Looking for the hardware design files? The schematic and much more is available at the download page.
It is not necessary to understand every part of how the Video Game Shield works to play or make video games for the Arduino. However, knowledge is power!
There are two main aspects of the Video Game Shield: the video interface and the Nunchuck interface.

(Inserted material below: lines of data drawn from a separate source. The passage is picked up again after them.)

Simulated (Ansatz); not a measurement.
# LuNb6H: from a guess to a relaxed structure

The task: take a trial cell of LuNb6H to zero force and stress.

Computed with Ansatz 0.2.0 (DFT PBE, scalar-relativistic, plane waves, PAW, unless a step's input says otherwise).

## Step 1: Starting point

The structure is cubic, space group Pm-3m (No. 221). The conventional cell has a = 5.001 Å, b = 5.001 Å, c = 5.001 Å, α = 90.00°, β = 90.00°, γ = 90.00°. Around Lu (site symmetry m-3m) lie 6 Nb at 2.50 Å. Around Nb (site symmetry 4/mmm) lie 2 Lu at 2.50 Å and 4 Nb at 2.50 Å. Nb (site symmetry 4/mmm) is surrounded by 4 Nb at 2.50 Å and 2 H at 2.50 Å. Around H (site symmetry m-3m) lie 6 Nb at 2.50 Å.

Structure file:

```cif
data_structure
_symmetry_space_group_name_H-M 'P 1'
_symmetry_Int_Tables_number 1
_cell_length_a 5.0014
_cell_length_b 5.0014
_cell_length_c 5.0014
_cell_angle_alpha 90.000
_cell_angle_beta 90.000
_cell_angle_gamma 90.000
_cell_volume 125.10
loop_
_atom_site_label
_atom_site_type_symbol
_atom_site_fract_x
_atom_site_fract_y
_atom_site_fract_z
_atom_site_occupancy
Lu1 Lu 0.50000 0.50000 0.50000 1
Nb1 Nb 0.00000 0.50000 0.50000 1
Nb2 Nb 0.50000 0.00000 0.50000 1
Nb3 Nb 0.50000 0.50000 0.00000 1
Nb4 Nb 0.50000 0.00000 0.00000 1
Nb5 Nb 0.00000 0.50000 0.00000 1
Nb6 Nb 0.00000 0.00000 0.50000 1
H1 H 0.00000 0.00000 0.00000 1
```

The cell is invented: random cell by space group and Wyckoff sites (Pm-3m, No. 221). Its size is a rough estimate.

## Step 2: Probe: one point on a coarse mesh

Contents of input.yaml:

Black and white analog broadcast television is relatively simple. In an old TV, an electron gun is used to draw a static image across a display, line by line, top to bottom. The gun is stationary, and the beam of electrons is directed using magnetic fields. When the beam of electrons reaches the end of the display, the next picture is drawn, line by line, starting at the top. The individual horizontal lines are called scanlines and each picture is called a frame. There is a delay between the time when the electron beam reaches the last part of a line and moves all the way back to the start of the next line. This is called the horizontal refresh. There is also a delay between the time the beam reaches the end of the frame and has to be guided back to the top of the screen for the next frame. This is called the vertical refresh or vertical blanking interval. Over the years, various standards have used the vertical blanking interval to transmit extra data in a mostly backwards compatible way. This extra data includes color, and closed caption text.
All current analog television schemes are interlaced. Interlacing video means to split each frame into two parts–the even numbered lines and the odd numbered lines, and show them sequentially. Interlacing has some trade offs, but increases the effective resolution of video.
Black and white analog broadcast television consists of a single analog voltage varying over time. If we create an analog voltage and time it just right, we can draw black and white pictures on a television. Granted, we have to be quick about it, but we can do it. The “normal” way of creating analog voltages on an Arduino is called pulse width modulation, or PWM.
This is what happens when you use analogWrite. Unfortunately, the Arduino’s pulse width modulation isn’t fast enough for our needs, so we can’t use analogWrite. To create a black and white signal, we need to be able to output three voltages:
- 0 volts, for the synchronization pulses
- 0.3 volts, for the black parts of the image
- 1 volt, for the white parts of the image
We can do this with two pins and two resistors:
This is a very common circuit fragment, and is given a special name: a voltage divider.
If the two resistors were identical, the voltage of the node in between the two pins with respect to ground would be exactly in the middle of the voltages of the two pins. If the first pin was 5 volts and the second pin was 0 volts, the middle node would be at 2.5V. This comes from Ohm’s law. The same amount of current is going through each resistor. Why? Where else would the current go when it goes down one side *besides* right up the other side? Because the voltage across a resistor is the product of the current through that resistor and the resistance of the resistor, the voltage across each of the identical resistors would also be identical. Similarly, if the first pin was 5 volts and the second pin was also 5 volts, the intermediate node would also be at 5 volts.
We can vary the ratio of the resistances of R1 and R2 to get our desired voltage levels. If R1 was twice the resistance of R2, and pin 1 was at 5V and pin 2 was at 0V, the common node would be 1/3rd of 5V, or about 1.6 volts. Similarly, if we reversed the pins, and pin 1 was now at 0V and pin 2 was now at 5V, the common node would be 2/3rds of 5V, or about 3.3 volts.
We’re going to need something else to get this to work. There’s a hint in the question two paragraphs above. When we attach this middle node to a television input, the television input isn’t going to act like a multimeter, which doesn’t (or shouldn’t!) affect your circuit. By hooking up the television, we’re going to introduce another resistance in the mix.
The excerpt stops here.